THIS IS 40
by Jeff Marshall
For some reason, reaching 40 always seemed like a big deal to me when I was growing up. I remember being an overly dramatic youngster, claiming how I would never make it to 18, and then to 21, and then to 30… By the time I reached 30 the drama settled down and I stopped trying to determine how long I’d make it on earth!
There’s something about 40 though – think about it!
Both Jesus and Mozart have been dead for 5 years – and look at all they’ve accomplished!
Meryl Streep has won two Oscars and six other nominations – and my only film was MURDER ON GILLIGAN’S ISLAND for German Club in high school!
John Glenn has orbited the earth – and all I’ve done is gone on one of those gravity-free rides at the carnival.
Hank Aaron has hit his 715th home run – and I can honestly say…I can’t think of anything I have done, ever will do, or could ever imagine doing 715 times.
I turned 40 last year. Forty is when I started looking back at my accomplishments, or lack thereof, and looking forward to what I still wanted to do before senility, arthritis, and wearing my pants up to my neck took over.
I’m not for certain, but I think I may have gone through a mid-life crisis, although I’ve been using this excuse for every mood swing since I was 25. For a period of time, I was hanging out with people way younger than me, playing video games, listening to music other than Mozart and Mancini. True, I didn’t buy a motorcycle or get a toupee or have every body part pierced. Maybe it was just belated rebellion.
I’ve noticed at 40 my biggest enemy has become GRAVITY. A great movie but everything else associated with this word stinks. The chins are drooping a bit more – turkey neck is ensuing. I can’t wave goodbye unless I’m wearing a shirt with sleeves. The bags under my eyes require check-in at the airport.

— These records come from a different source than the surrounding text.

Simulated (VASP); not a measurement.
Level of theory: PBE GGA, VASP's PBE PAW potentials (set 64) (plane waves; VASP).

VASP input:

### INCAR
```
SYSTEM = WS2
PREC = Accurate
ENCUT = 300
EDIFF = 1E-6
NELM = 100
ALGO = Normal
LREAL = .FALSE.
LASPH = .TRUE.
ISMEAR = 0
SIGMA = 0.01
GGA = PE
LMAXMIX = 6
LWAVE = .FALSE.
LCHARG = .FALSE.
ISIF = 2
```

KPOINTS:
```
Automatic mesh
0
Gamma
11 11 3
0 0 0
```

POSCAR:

I also find that getting out of bed in the morning has become akin to an acrobatic feat worthy of Barnum and Bailey. I have to contort my body like a pretzel and gradually roll off of the mattress. Gone are the days when I would jump out of bed greeting the start of a new day with a smile and a Zip-a-Dee-Doo-Dah – it’s now more of a groan and a Yo-Ho-Heave-Ho.
Now I dread the thought of 50! Will I spend every day watching the Weather Channel? Will I become infatuated with which gas station has the cheapest prices throughout the tri-state area? Will I wear black socks and sandals? I guess I have a little while before I have to worry too much – 8 years, 9 months, 1 week, and 1 day to be exact – but who’s counting?!